Tug of War (Part 3, Chapter 24)

Part 3, Chapter 24

Tug of war, I remember doing this.  Tug of war: a battle between people of strength, endurance and strategy that ended in one team winning and another losing.  It was fun to watch it, but difficult to participate in it, and I never wanted to be on the losing team.  Now, I bring up this image because we are all familiar with it, but in this case I want us to think of it differently.

St. Francis De Sales talks about society and solitude.  Now, image that one of our tug of war teams is society and the other solitude.  There is a healthy tension between both.  We shouldn’t be pulled in one direction too much or the other.  Rather, we should be both in solitude and society, sometimes a little more and sometimes a little less, and yet the tension should remain on the rope.  “We are told to love one’s neighbor as one’s self.  In token that we love him, we must not avoid being with him, and the test of loving one’s self is to be happy when alone” (Introduction to the Devout Life, 121).  We can see the tension here of being alone with the Lord and being with people.  We need to do both.  Yes, we need to pray and be alone with God (much of this book talks about that), but we also need to be with people.  “Our own devout life will be materially helped by intercourse with other devout souls” (Introduction to the Devout Life, 122).  Both solitude and society can help us grow in the way of following the Lord. 

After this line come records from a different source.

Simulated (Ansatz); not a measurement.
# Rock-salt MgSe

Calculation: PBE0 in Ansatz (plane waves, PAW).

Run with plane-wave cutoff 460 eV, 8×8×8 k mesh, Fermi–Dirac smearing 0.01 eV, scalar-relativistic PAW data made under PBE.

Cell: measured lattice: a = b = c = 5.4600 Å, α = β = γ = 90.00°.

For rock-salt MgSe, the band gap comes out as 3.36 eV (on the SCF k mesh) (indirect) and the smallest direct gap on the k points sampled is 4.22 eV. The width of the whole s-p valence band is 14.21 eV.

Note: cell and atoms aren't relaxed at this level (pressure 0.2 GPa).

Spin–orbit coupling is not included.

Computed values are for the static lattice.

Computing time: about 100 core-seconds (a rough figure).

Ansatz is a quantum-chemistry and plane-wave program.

There are some pitfalls that should be avoided in both.  Most of us are not called to be hermits (alone with the Lord).  We are called to be men and women who pray.  There can be a danger though of staying in prayer and not dialoging with others as sometimes we are not being filled with the Lord; we are filled with something else; that is why we need society and a spiritual guide.  But there are problems with society too!  “Depreciating this person, slandering another, wounding a third, stimulating the folly of a fourth—all such things, however amusing, are foolish and impertinent” (Introduction to the Devout Life, 123).  In other words, there are some things in society that we should avoid and these are just some of them.  Silence and noise, solitude and society are needed; we should keep a healthy tension in living these out.